On most airplanes, you can trim the elevator by turning a wheel or crank that sets a tab — a flap on a flap — that then redirects the airflow to hold the elevator or stabilator at a certain angle of attack. Elevator trim is fairly important, since it saves you from having to hold constant pressure on the yoke to keep the plane from diving to the ground or going nose up and stalling. Fancier planes also have rudder and aileron trim (the Warrior has a fake rudder trim that’s really just a spring in the control system).
Since I bought my Piper Warrior II in December 2002, the elevator trim wheel has been surprisingly hard to move. Sometimes I almost get used to it, but then I fly another plane and notice that the wheel does not require 20+ lb of force to turn. At every annual inspection, I’ve squawked the trim, and mechanics have replaced the cable, replaced the pulley, and tried various lubricants. It always seemed a bit easier afterwards, but then soon went back to its old self.
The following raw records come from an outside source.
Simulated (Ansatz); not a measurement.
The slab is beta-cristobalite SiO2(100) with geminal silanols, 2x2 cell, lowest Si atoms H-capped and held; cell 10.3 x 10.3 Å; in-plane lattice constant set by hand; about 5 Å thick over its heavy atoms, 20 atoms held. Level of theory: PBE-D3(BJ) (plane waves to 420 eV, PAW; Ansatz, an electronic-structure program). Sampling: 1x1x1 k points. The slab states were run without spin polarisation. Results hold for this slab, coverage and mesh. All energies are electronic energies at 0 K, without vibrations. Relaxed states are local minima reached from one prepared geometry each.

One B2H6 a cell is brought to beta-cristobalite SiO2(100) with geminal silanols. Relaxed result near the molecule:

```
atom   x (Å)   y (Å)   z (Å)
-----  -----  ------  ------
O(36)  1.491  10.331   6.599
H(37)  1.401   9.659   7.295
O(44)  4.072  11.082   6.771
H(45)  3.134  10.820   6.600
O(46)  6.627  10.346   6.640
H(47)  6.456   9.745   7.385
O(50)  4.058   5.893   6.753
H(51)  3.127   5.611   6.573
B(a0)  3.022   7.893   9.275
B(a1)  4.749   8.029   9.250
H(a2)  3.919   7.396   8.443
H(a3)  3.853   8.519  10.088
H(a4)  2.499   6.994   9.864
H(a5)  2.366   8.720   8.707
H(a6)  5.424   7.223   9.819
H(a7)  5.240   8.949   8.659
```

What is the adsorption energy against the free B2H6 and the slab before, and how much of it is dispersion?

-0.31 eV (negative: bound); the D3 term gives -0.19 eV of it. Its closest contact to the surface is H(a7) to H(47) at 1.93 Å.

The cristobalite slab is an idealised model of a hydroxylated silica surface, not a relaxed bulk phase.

This year, I squawked the trim once again, but the mechanic wasn’t satisfied just relubing; instead, he decided to examine the trim tab itself, and he noticed that when you turn the trim wheel, the tab flexes, but that the hinge has seized up with corrosion and does not seem actually to move. I imagine that it has been moving some — since it also acts as an anti-servo tab, the plane would be tricky to control otherwise, and I’m sure that I verified at least some movement on every preflight — but it’s still strange to think that I’ve been flying single-pilot IFR with no autopilot and trimming my plane by flexing aluminum through brute force alone. Man vs. machine, indeed.